Reliability analysis for wireless communication networks via dynamic Bayesian network

YANG Shunqi ,ZENG Ying ,LI Xiang ,LI Yanfeng ,and HUANG Hongzhong

1.School of Naval Architecture and Ocean Engineering,Huazhong University of Science and Technology,Wuhan 430074,China;2.School of Mechanical and Electrical Engineering,University of Electronic Science and Technology of China,Chengdu 611731,China;3.China University of Petroleum at Karamay,Karamay 834000,China

Abstract: The dynamic wireless communication network is a complex network that needs to consider various influence factors including communication devices,radio propagation,network topology,and dynamic behaviors.Existing works focus on suggesting simplified reliability analysis methods for these dynamic networks.As one of the most popular modeling methodologies,the dynamic Bayesian network (DBN) is proposed.However,it is insufficient for the wireless communication network which contains temporal and non-temporal events.To this end,we present a modeling methodology for a generalized continuous time Bayesian network (CTBN) with a 2-state conditional probability table (CPT).Moreover,a comprehensive reliability analysis method for communication devices and radio propagation is suggested.The proposed methodology is verified by a reliability analysis of a real wireless communication network.

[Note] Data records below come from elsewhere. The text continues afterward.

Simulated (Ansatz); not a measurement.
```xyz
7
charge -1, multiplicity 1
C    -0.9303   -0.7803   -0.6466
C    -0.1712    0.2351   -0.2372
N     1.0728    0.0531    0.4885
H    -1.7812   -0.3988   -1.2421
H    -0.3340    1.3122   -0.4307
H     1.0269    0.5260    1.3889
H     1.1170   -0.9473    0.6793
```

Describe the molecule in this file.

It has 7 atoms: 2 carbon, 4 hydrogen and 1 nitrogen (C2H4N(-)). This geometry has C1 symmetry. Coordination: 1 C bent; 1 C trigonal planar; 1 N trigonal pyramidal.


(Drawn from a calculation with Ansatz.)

Keywords: dynamic Bayesian network (DBN),wireless communication network,continuous time Bayesian network (CTBN),network reliability.

1.Introduction

With the rapid development of radio-frequency technology,wireless communication turns to be an essential technology in business,transportation,and daily life [1].As the transmission rate of communication increases,its defects such as disconnecting from the internet appear gradually.A reliable wireless communication network becomes more and more important,and more research is devoted to reliability analysis of wireless communication networks [2-4].Radio propagation reliability [5],communication device reliability [6],and wireless communication network reliability [7] are three of the hottest issues in communication reliability analysis.Sufficient scientific achievements are applied to the former two topics,but wireless communication network reliability analysis is still a difficult problem.How to quantify the impacts of devices and radio propagation reliability on the full networks is one of the most important questions that need to be solved urgently.

For radio propagation reliability,one of the most popular analytical methods is to evaluate the path loss [8],which is the most effective factor in radio communication.Research on path loss released by international communication sectors provides influence factors of communication scenarios [9],line-of-sight (LOS) probability[10],and antennas [11].Path loss models provide an empirical model to describe a linear proportionality between the communication distance and path loss under different scenarios.Existing radio propagation reliability models [12] adopt the lognormal distribution to fit the distribution of communication distance and derive the probability distribution function (PDF) of path loss,which can be applied to evaluate the radio propagation reliability via the threshold of path loss value.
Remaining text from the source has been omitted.